London – The Scythian people, predecessors of the Mongols, ruled a massive area of the Eurasian steppe located between Northern China and the Black Sea, between the ninth and the second century B.C. Little has been known about their culture, until now.

The “Scythians: Warriors of Ancient Siberia” exhibition was launched at the British Museum in London to change the people’s perception of this ancient culture.

Back then, people feared the Scythians, calling them “warriors on horseback”. They used to drink milk from the skulls of their enemies, tattoo themselves with charcoal and consume cannabis.

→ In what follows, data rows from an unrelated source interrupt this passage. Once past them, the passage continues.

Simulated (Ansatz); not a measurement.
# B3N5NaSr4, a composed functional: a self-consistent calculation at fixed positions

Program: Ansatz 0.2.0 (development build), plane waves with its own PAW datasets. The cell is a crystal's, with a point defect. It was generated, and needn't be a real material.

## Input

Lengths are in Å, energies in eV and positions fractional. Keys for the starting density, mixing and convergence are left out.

The Scythians, who spoke Persian, had no written language, so information about them comes from ancient Greeks, Assyrians and Persians.

The exhibition’s website reads: “For centuries, all traces of their culture was missing, and buried under the ice.”

The exhibition, which runs until January 14, wonders whether the civilization is the inspiration behind the famous “Game of Thrones” book and television series.

Most of the 200 pieces featured in the exhibition come from southern Siberia. Many of them are borrowed from the Hermitage Museum in St. Petersburg and are being exhibited outside of Russia for the first time.

The artifacts are are well preserved because they have been buried under ice in the burial hills and tombs of the Altai Mountains in Central Asia.

The exhibit includes pieces discovered at archaeological excavations during the rule of Russia’s Peter the Great in the early 18th century. They include the head of a chief from Scythian tribal, displaying his tattooed skin and glittering gold necklaces. Other pieces include embellished gold for men and women, pendants, leather shoes, and some well-preserved pieces of cheese.

According to the German News Agency (dpa), the exhibit also features engraved stone and massive sarcophagi.

The Scythians, predecessors of the Huns and Mongols, revered horses and relied on them in their wars. Horses, adorned with heavy embellishments, were often buried with their owners to accompany them in their afterlife.